Gay and lesbian rights advocates expressed chagrin Sunday at the lack of urgency President Obama seems to be giving his campaign promise to overturn the ban on gays and lesbians serving openly in the armed forces.
Defense Secretary Robert Gates acknowledged on Fox News Sunday that funds have been allocated for the 2010 budget to enforce the "Don’t Ask/Don’t Tell" policy.
"It continues to be the law," Gates said, "and any change in the policy would require a change in the law. We will follow the law, whatever it is."
Earlier this month, White House spokesman Tommy Vietor issued a statement claiming that President Obama supports changing the law. "As part of a long-standing pledge, he has also begun consulting closely with Secretary Gates and [Joint Chiefs] Chairman [Admiral Mike] Mullen so that this change is done in a sensible way that strengthens our armed forces and our national security."
But Gates said the "dialogue" about overturning the ban "has really not progressed very far at this point in the administration. I think the president and I feel like we’ve got a lot on our plates right now, and let’s push that one down the road a little bit."
Aubrey Sarvis, executive director of the Servicemembers Legal Defense Network — which supports the overturning of the ban — issued a statement saying that "Gates hardly gave a sound reason for kicking ‘Don’t Ask, Don’t Tell’ down the road — or essentially back tracking on a campaign promise made by his commander in chief. I trust the secretary was not speaking for President Obama, who, hopefully, will issue the call for repeal when he sends his Defense Department budget to Congress in a few weeks. This is about timely leadership."
Sarvis continued: "It’s also called multitasking. Right now is the time — while we’re engaged in two wars — we need the most qualified men and women serving. This is not the time to keep firing linguists and intelligence analysts because of their sexual orientation. The longer the president and Pentagon delay the issue, the fewer linguists and intelligence analysts the Pentagon will have to call on to fight terrorism in Pakistan and Afghanistan."
Conversely, a 2008 report for the Center for Military Readiness, which opposes overturning the ban, warns that such an action would cause "unprecedented harm to discipline, morale, recruiting and readiness. …T his would be tantamount to forcing female soldiers to cohabit with men at all times, regardless of the impact on discipline and morale. Stated in gender-neutral terms, in conditions of ‘forced intimacy,’ a phrase used in current law, persons will be exposed to persons who may be sexually attracted to them."

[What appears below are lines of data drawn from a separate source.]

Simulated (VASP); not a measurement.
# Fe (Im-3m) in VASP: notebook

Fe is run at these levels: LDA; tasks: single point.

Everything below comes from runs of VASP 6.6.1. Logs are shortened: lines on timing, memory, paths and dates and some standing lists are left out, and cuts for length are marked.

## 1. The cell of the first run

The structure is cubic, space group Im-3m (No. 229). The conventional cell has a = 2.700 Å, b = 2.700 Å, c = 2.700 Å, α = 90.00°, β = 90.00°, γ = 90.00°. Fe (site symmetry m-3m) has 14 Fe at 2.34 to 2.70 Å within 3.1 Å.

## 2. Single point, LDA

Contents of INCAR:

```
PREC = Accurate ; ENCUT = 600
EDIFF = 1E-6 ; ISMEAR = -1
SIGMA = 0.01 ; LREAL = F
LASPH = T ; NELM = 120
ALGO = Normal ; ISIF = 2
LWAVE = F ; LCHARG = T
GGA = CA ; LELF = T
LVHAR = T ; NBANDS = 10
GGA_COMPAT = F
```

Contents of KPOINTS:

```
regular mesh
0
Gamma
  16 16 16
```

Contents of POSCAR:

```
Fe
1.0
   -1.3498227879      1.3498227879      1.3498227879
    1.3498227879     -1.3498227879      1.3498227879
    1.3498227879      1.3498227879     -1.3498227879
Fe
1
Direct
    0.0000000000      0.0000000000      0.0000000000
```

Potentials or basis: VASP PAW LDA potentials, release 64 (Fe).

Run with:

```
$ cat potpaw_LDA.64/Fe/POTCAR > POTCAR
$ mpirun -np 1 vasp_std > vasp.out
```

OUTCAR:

Almost 13,000 total service members have been discharged since "Don’t Ask/Don’t Tell" became law under President Bill Clinton in 1993.
A 2004 study by the Government Accountability Office found that of the then-9,488 service members discharged from the military for gay and lesbian conduct, approximately 757 — or 8 percent — "held critical occupations," meaning the kinds of jobs for which the Pentagon offers selective re-enlistment bonuses. That number included 322 with "skills in an important language such as Arabic, Farsi or Korean."
In 2006, we told you the story of one of these service members, Arabic speaker and former member of military intelligence Bleu Copas.
The wars in Iraq and Afghanistan have brought more attention to the ban than previously existed. In 2005, I told you about Iraq War veteran and Purple heart recipient Sgt. Robert Stout of Utica, who was patrolling an area about an hour southeast of Samarra when he was injured by a grenade blast. In 2007, Jon Karl and I told the story of Petty Officer 2nd Class Jason Knight, who said the U.S. Navy knew he was gay, discharged him after he admitted his sexuality, and then recalled him to serve in the Middle East.
In January, White House press secretary Robert Gibbs said that "there are many challenges facing our nation now and the president-elect is focused first and foremost on jump-starting this economy. So not everything will get done in the beginning but he’s committed to following through" with ending Don’t Ask/Don’t Tell.
Eighty-one percent of the public, according to a December CNN/Opinion Research Corp. poll, believes openly gay and lesbian Americans should be allowed to serve in the U.S. military.